Orlando: Microsoft has launched a new $40-million programme aimed at harnessing the power of Artificial Intelligence (AI) for disaster recovery, helping children, protecting refugees and displaced people and promoting respect for human rights.
The tech giant said it would execute the five-year programme by working deeply with select non-governmental and humanitarian organisations through grants, investment of technology and shared expertise.
Unveiled at the annual “Microsoft Ignite 2018” conference here, the programme called “AI for Humanitarian Action” is part of Microsoft’s “AI for Good initiative” that was launched in July last year.
“Today, in conjunction with the United Nations General Assembly meeting, we are announcing AI for Humanitarian Action, a new $40-million dollar five-year Microsoft programme,” said Microsoft President Brad Smith.
Microsoft said its “AI for Humanitarian Action” programme will accelerate the pace of innovation by managing strategic AI projects that demonstrate new applications, delivering reusable solutions and partnering with others to expand and scale initial projects.
AI can address humanitarian causes in myriad ways. For example, AI technologies like machine vision can quickly analyse images of roads damaged or destroyed by an event, making way for a faster and safer response, Smith explained.
“In a new partnership with the World Bank, United Nations, and partners from the tech industry, relief organisations will be better able to predict when and where future famines will occur so aid can arrive earlier, potentially saving more lives,” the Microsoft President noted.
AI and Machine Learning (ML) also have the potential to improve the lives of approximately 68 million displaced people in the world, 28 million of whom are refugees.
“AI can help optimise the delivery of aid, supplies, and services to refugees and can scale NGOs’ efforts to communicate and understand displaced peoples’ needs,” Smith explained.

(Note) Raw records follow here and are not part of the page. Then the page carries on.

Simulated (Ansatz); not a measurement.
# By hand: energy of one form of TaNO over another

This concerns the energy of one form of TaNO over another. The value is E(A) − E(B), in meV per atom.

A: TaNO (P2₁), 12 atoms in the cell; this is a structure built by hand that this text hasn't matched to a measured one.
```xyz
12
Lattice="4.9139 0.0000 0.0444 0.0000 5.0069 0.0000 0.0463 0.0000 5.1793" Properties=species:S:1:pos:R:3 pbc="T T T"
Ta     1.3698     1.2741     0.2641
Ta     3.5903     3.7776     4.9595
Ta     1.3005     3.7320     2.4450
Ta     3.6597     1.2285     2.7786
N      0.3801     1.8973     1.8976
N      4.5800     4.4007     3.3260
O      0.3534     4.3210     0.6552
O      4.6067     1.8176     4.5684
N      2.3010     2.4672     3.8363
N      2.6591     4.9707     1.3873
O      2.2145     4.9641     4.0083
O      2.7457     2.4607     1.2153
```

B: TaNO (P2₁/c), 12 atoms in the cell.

The company said it would collaborate with NGOs and humanitarian organisations to accelerate breakthrough solutions to help monitor, detect and prevent human rights abuses.
“We are hopeful the world will see what a compelling force for good AI can be when it’s used well in partnership with innovative NGOs. By ensuring technology fulfils its promise to address the broadest societal needs, we can empower everyone to achieve more,” Smith noted.